Mr. Speaker, in my opinion, we will not disagree much today. We have reached consensus and I think we have covered the issue.
The name of the game is simple. Are we fed up enough to be bothered? The issue is we have to respect the citizen.
We have all been interrupted by phone calls during supper time or when we are watching television. It is irritating. At some point consumers need to be protected. Obviously there are important situations that we must continue to protect.
My colleague from Kamouraska—Rivière-du-Loup—Témiscouata—Les Basques mentioned the health care sector. When business relations have been established, whether in insurance or life insurance, it is essential and important to keep them. It was time to clean house with this type of bill.
You will not be surprised to learn today that, unless I am mistaken, all the political parties were in favour of these two amendments. They are two simple amendments regarding protection that will impose harsher penalties on certain people who might abuse the public. Some might say it is more flexible in terms of dollar amounts, but we now have a maximum fine. In that vein, it is important to mention that the fines for offending companies can be between $5,000 and $15,000.
All this telemarketing is intrusive and almost abusive. Personally, I think the consumer is king and needs to have an opportunity to protect himself. Canada is not the only country with a national do not call list. It is a good idea to provide a tool like this.
There is something else that I also find interesting. I am not a great fan of the CRTC. In my opinion, it is in need of an in-depth reform. There are certain things that should be done differently. However, we do need a body to manage telecommunications and cultural institutes. At some point, we will have to take a very serious look at this issue.

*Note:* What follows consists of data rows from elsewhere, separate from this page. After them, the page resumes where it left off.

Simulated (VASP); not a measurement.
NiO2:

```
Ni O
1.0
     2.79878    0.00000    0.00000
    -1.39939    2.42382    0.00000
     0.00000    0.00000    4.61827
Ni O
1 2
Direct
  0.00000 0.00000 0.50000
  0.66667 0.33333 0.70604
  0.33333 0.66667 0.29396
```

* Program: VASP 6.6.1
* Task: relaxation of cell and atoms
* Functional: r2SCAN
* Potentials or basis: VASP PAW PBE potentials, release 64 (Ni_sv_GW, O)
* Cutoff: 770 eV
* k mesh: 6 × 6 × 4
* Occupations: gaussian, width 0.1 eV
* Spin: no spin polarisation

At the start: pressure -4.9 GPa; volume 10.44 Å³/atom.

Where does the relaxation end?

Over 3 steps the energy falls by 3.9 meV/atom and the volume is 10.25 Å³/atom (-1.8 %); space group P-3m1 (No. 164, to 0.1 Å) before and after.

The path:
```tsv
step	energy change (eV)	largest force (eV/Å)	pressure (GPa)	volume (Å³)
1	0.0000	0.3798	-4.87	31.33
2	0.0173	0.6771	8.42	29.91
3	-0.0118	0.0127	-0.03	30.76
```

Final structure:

We all remember the satellite radio issue. That really bothered me, and I was not afraid to speak my mind, as usual. With the tools that we currently have, the CRTC will, of course, have to ensure that it implements this bill and its proposed amendments. I think that fines are a very good idea. It goes without saying that having administrative monetary penalties will help us deal more effectively with these people. We will be better equipped.
I will not go so far as to say that it is a cure-all, because we should show some restraint. When my friend and colleague from the Bloc Québécois has an opportunity to make a remark on Canada, I suppose it is only fair to let him do so. However, we should not forget that some good things are done on the North American continent. There is real cohesion as regards crime or certain other issues.
The purpose of these amendments was not only to increase transparency and accountability—and I will discuss this later on—but also to provide tools to really protect the public.
The other thing is that we have a do not call list. We all agree on this. Why? Because we gave ourselves reasonable verification tools. We also made sure that after three years we will be able to conduct the required review not only of the fines, but of the bill itself. We will see how well everything worked and then we can make changes as needed.
It is good to have this national do not call list. Obviously there are exemptions for the health sector and for existing business relations, as was mentioned earlier. The intention is not to impede the business sector. I am a former life insurance agent. Selling life insurance is a long process that does not happen overnight. Changes occur in our personal lives. There are needs in the financial services sector. It is necessary to maintain constant contact and to distinguish that from the abuse and irritating people who call proposing all sorts of things. There is nothing more irritating than listening to a machine. At first it seems like we are talking to a person and then, two minutes later, we realize that a machine is trying to make us jump through all sorts of hoops. At some point, things need to be done properly.
I want to say one last thing. I am entirely in favour of both amendments and I wish the hon. members of this House a good weekend.